Although the origins of the MMT go back to the early 1990s and debates on neo-chartalism have been going on for longer than a decade, since many new supporters and opponents have jumped in the wagon after the MMT became popular in the summer of 2018, the intensity of the debates has been growing. The reader can consult, for example, the October 1, 2019 issue of the Real-world Economic Review for a recent debate.[i]  A detailed discussion of the MMT is beyond the scope of this article. However, focusing only on the payment and settlement aspects of the MMT, we mention that an important contribution of the MMT is the clarification of the role the Treasury account at the Central Bank—the Treasury General Account (TGA) in the US and the Treasury Single Account (TSA) in most other countries (see, for example, Yaker and Pattanayak 2010)—plays in the money creation process.

In the rest of this section, we give a brief description of domestic money creation, which we will need in the next section. In many jurisdictions, domestic banks can create foreign currency (mainly US dollar and euro) deposits by extending foreign currency loans also, but we leave this out for simplicity. Further, we avoid discussing the roles the international monetary system, as well as shadow banks, play in modern money creation also for the same reason.

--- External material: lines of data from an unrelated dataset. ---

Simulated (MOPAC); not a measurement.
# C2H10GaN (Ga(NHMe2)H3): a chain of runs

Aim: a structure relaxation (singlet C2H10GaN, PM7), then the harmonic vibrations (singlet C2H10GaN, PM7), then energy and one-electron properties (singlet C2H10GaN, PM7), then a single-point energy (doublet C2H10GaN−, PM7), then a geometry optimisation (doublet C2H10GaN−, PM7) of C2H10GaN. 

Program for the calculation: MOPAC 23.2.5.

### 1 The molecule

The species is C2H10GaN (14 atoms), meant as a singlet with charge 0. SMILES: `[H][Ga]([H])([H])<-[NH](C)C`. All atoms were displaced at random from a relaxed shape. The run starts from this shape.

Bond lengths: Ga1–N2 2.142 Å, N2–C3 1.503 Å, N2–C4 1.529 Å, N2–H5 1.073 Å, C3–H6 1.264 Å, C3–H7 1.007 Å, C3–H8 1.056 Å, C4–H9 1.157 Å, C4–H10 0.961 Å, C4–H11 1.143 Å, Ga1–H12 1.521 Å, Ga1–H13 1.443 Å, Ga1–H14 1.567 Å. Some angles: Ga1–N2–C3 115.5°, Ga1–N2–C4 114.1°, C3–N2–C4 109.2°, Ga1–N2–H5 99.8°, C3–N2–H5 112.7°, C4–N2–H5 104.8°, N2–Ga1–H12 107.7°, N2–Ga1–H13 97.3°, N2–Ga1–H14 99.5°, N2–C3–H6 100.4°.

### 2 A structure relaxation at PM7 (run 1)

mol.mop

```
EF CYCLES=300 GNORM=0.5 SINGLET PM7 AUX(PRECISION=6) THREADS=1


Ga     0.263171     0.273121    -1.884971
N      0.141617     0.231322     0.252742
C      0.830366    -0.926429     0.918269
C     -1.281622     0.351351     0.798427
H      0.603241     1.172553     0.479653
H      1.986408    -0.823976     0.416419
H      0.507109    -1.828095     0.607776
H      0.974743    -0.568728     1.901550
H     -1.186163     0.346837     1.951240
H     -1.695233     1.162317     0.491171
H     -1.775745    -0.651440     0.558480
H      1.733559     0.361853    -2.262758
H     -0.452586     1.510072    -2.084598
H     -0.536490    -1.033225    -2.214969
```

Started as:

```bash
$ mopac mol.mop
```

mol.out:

Since we ignore the shadow banks and the rest of the world for simplicity, there remain four major players in domestic money creation: (1) the Treasury, (2) the Central Bank, (3) the banks, and (4) the non-bank rest consisting of non-bank financial corporations, non-financial corporations, and households. A fifth player is the banking regulator unless the Central Bank is it, and there are many jurisdictions in which there are multiple banking regulators. Irrespective of the case, however, it is always the Central Bank that sets the reserve requirement as the reserve requirement is a monetary policy tool, whereas the banking regulator sets the capital requirement (see, for example, Öncü 2017 for a detailed discussion), among other things.

The three primary types of money in current domestic monetary systems are (1) cash (banknotes and coins), (2) reserves (deposits of the banks at the Central Bank), and (3) customer (non-bank rest) deposits at the banks or, for short, deposits. Deposits are claims on the Treasury created cash, as well as on the Central Bank created reserves.  As empirically demonstrated by Werner (2014, 2016), only the CCT conforms to empirical facts, meaning banks create deposits by extending loans and purchasing real or financial assets. Or, in Schumpeter's words, "bank loans and bank investments do create deposits (Schumpeter 1954)."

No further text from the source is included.